Contemporary Perspectives on Young Children’s Art

After years in which the matter of child art seemed to be relatively well understood, its progress described in sufficient detail to guide both pedagogy and parenting, there is a resurgence of interest in understanding art in contemporary childhood. Classification of children’s drawings according to the complexity of their structure—looking, for example, at the placement of the baseline in landscapes, or the number of details in human figures—has come to seem less important and less useful as a source of knowledge than the information that can be gleaned from the content of their work.

Children’s drawings are now recognized across disciplines as important social documents, sources of information about children’s interpretations of their experiences, and ways of eliciting conversation about their interests and ideas.

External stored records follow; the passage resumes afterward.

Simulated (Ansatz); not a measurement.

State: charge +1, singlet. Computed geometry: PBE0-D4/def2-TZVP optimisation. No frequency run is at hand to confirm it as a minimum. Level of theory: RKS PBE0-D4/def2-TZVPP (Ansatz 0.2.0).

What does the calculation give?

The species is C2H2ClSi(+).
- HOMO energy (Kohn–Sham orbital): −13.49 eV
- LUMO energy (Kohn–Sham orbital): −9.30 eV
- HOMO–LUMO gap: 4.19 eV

With this renewed interest in the content of children’s drawings has come increased attention to the contexts, cultures, and circumstances in which children make art and the influences that come into play in that process. The recognition that drawing, for young children, is an immediate, ephemeral, and social act, and that finished drawings sometimes mask the competence of the child and the complexity of the process that brought the drawing about, recommend close observation and careful documentation of drawing events. This understanding of the importance of the conversations, gestures, and sequences of actions and decisions surrounding children’s engagement in art making informs much current theory and practice on early childhood art.

Currently, adults interested in the ways children make meaning through image making pay increasing attention to the social and performative context that surrounds young children’s artistic productions and also consider children’s agency as producers and critics of culture, rather than mere consumers. While children’s drawings have been the focus of most research and theoretical attention, newly expanded images of children’s capabilities as artists and audiences for cultural materials, including traditional art forms and contemporary visual culture, provide a broader understanding of children’s participation in the visual arts. Children’s video works, their performances, the choices they make in clothing, toys, music, and movies—artifacts of the visual and material culture of childhood—have come to be considered as sites where children make choices and meaning through visual means. This interest in the cultural context of childhood has led to interest in the kinds of art that children produce on their own or with peers, for their own purposes, beyond the work expressly sanctioned by adults in the public space of the classroom.

Practices that challenge established assumptions of how children develop in art—for example, the highly sophisticated art works that children in the preschools of Reggio Emilia routinely produce—have prompted scholars in the fields of education and developmental psychology to reconsider how and when children develop in and through making art-like things. The developmental questions have not been abandoned, but rather reframed through compound lenses that offer multiple points of view that promise to inform our understanding of how and when development happens. Despite these changes, interest in children’s drawings remains high, since young children’s drawings continue to serve as places where children strive to construct and communicate meaning through visual languages. See also Language Diversity; Symbolic Languages.

Further Readings: Bresler, Liora, and Christine Marme Thompson, eds. (2002). The arts in children’s lives: Context, culture, and curriculum. Boston: Kluwer; Kellogg, Rhoda (1970). Analyzing children’s art. Palo Alto, CA: National Press Books; Kindler, Anna M., ed. (1997). Child development in art. Reston, VA: National Art Education Association; Leeds, Jo Alice (1989). The history of attitudes toward child art. Studies in Art Education 30(2), 93-103; Lowenfeld, Viktor (1957). Creative and mental growth. 3rd ed. New York: Macmillan; Wilson, Brent (2004). Child art after modernism: Visual culture and new narratives. In Elliot W. Eisner and Michael D. Day, eds. Handbook of research and policy in art education. Mahwah, NJ: Erlbaum, pp. 299-328; Wilson, Brent (1997). Child art, multiple interpretations, and conflicts of interest. In A.M. Kindler (ed.), Child development in art. Reston, VA: National Art Education Association, pp. 81-94.